Have you ever seen an older couple bickering and think, that’s sweet?
There’s something about the way they argue that shows how well they know each other and the deep love and understanding they have for each other.
In general, arguing in a relationship is taken as a negative sign but according to new studies by psychologists, couples who argue may be in a healthier relationship than couples who don’t argue.
According to Dr. Stephanie Sarkis, an expert for Psychology Today, that there are seven ingredients to a healthy and happy relationship, and arguing is one of them.
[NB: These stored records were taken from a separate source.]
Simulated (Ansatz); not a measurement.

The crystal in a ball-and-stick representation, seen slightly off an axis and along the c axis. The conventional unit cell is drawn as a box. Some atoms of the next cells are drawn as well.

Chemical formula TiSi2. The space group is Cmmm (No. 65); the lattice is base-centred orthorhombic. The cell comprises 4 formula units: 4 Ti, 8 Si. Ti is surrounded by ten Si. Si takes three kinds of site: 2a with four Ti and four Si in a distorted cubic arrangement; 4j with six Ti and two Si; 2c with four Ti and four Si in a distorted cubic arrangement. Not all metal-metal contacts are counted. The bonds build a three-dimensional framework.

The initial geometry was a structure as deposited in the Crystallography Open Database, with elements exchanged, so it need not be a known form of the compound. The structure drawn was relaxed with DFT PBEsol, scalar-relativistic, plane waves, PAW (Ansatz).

“I’ve never seen a healthy couple that doesn’t argue. They never fight, however – they argue. If a couple comes into my office and tells me they’ve never argued, something isn’t quite right. You can argue without fighting. Arguing is non-combative – you and your partner state your points of view without name-calling or raising your voice. Sometimes you agree to disagree – and that’s okay. Figure out what your ‘non-negotiables’ are – the things that you will not budge on. Now rethink that list. I like the saying, ‘you can either be right, or married’.” – Dr. Stephanie Sarkis.
Multiple US studies show that for a few reasons, couples who argue are more likely to stay together. One of the main reasons is that couples who argue, allow each other to focus on problems and get them out in the open while they’re still fresh. They don’t wait to try and solve them when they get too big to face.
According to studies, 44% of married couples believe that arguing more than once a week is great for keeping lines of communication open. This suggests that couples understand that by airing their problems and getting their partners to understand their needs, will actually help their relationship in the long run.
Couples who choose to fight and resolve their issues are fighting for their relationship and the commitment to stay together.
By continuing to argue and fight with each other, couples are showing that they are still interested in each other and they don’t want to walk away. By communicating, even through arguments, shows how interested they are in their other half.
Some psychologists point out that a lack of arguing could be a bad sign for the relationship. If you feel that you can’t be open and share your opinion, it could be a sign of an abusive dynamic within the relationship. If one partner is trying to silence the other, this could be a sign of abusive behaviour.
If you avoid key issues that really need to be resolved, you can end up feeling resentful of your partner. By opening up, discussing and arguing about these issues you can get everything out in the air and resolved ensuring resentment doesn’t get involved. Avoiding key issues is also a sign of passive-aggressive behaviour which has a negative effect on a relationship.
If you’re fighting positively, you’ll get rid of resentment and have a positive outcome which allows you to move forwards. If you’re having negative arguments, where you’re arguing for the sake of it and nothing is resolved, it can be abusive and lead to resentment.
Even though the overall trend of having regular arguments is beneficial for most relationships, having too many negative fights generally leads to breakups. If nothing positive is coming out of the fighting it will most likely lead to ugly fights and walking away.
If you’re arguing in the positive, healthy way then fighting will save your relationship, make it more interesting and keep it strong.
According to psychologists, there are a few rules to ensure that you’re fighting fair and positively. They mainly suggest focusing on the argument at hand, bringing up elements from the past won’t help and will only make the argument destructive.
If you’re in a relationship, you respect your partner. That respect shouldn’t suddenly disappear the moment you start arguing. Keep your argument respectful to keep everything positive and to stop it going to a negative fight.
It’s respectful to admit when you’re wrong. It’s not a sign of weakness to admit when you’ve made a mistake, it’s a sign of strength.
By bringing a third party into the argument, your partner will feel disrespected and upset. Definitely don’t compare your partner to someone else, it can only end badly.
Be careful not to cross lines that you can’t come back from. Hitting below the belt can be extremely difficult to overcome and it’s not easy to repair the damage you cause.